I rediscovered Elbow's "The Birds" yesterday.
Apparently I last played the song six months ago, which is a pretty long time considering how I still listen to a lot of music on the daily. I used to play that song much more frequently, though. Once a week, perhaps? Twice? It was a song that you could just immerse in, get lost in.
It helps that the song is eight minutes long. It also helps that the album it came off of was built to be immersed in. Build a Rocket Boys! came at an unusual time for the band: long a critical darling, with a dedicated following and seemingly happy with it, they broke out massively with the release of "One Day Like This" in 2008. Suddenly, a band known for its dense, lush, introspective songs had a following who are looking for a sweeping, emotional anthem.

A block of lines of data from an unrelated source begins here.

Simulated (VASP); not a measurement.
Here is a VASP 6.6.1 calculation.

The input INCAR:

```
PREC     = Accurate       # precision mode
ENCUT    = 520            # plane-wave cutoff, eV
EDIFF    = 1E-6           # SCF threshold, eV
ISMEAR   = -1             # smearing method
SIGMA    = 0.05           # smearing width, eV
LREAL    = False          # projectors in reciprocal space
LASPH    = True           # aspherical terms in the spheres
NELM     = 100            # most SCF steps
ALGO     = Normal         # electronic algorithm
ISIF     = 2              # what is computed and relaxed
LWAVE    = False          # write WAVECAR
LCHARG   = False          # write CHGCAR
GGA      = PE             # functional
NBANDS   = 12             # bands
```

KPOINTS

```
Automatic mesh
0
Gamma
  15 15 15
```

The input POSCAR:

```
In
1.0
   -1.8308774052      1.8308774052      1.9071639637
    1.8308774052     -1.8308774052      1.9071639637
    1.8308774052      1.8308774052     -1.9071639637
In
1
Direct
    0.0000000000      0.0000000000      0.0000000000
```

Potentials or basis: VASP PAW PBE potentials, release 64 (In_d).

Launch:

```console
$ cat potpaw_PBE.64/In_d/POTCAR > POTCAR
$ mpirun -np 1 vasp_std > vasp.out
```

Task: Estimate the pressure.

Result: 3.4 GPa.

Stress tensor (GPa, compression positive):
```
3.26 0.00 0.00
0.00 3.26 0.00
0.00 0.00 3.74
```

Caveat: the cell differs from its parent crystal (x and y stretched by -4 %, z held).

I'm not saying this to boast of knowing Elbow before all that; I have heard some of their earlier stuff before it all happened, but I count myself as among the masses who were converted when that song came along. This was when I still went to other countries with arguable regularity and spent at least one afternoon suffering from analysis paralysis in their record stores. I got a copy of The Seldom Seen Kid. (I have a different favorite song off it.) I later got a copy of Build a Rocket Boys! - a record surrounded by much anticipation, and somehow bucks expectations by both acceding to mainstream demands and doubling down on their prog rock influences. (It's a record that specifically warns you not to turn up the volume, because the quiet bits are supposed to be quiet. Wonder how that works out in a time of streaming.)
That explains "The Birds", an eight-minute song that kicks off the album, a song that plods along while quietly building up to a defiance of the norms. The song is about an elderly man who reminisces about an old love affair, and the carers in the facility he now lives in being patronizing around him.
What are we gonna do with you? Same tale every time.
And then the song swells up, the mechanical middle eight pushed aside in a rush of strings and horns, the song's subject standing up (in my head) and telling the story again. Or maybe he didn't stand up. Could he? But who's taking that memory away from him? It's one of his favorite moments. Nobody can take that away from him.
I did listen to this song on repeat years ago. I must've developed a Pavlovian response to it. When that moment hits, I stifle an urge to cry.
Back when I had a music blog I was toying with the idea of a week of songs that made me cry. Of course it never happened, likely because I was more preoccupied with closing the blog. I can't remember the other songs I considered writing about, but one of them is Dizzy's "Swim", a song that also has this one moment, just after the second chorus, that hits you. Especially if you listen closely to the words.
Sometimes the impact gets dulled by repeat plays. I've been listening to that Dizzy track a fair amount in the past few months, and sometimes it just passes me by. Maybe six months from now, after not playing it at all. (They did release a new album this year, after all. It's got some good stuff, but I haven't listened as closely now that I don't have a blog, meaning I don't have to.) That's what happened yesterday, when "The Birds" came on, when I strapped myself into that eight-minute journey and found myself stifling a cry.
We all know it's been a weird past few months, one where some of us - those of us who don't have the riches to do so - find ourselves stuck, unable to proceed, helpless as we watch our so-called friends show off their successes, among other things, of course. I think of talking about being sad, but I imagine - I always imagine - people like you dismissing me and what I feel and perhaps the courage to even talk about it, because I'm just repeating myself and I'm getting boring and why can't I just be happy for a change? What are we gonna do with you? Same tale every time.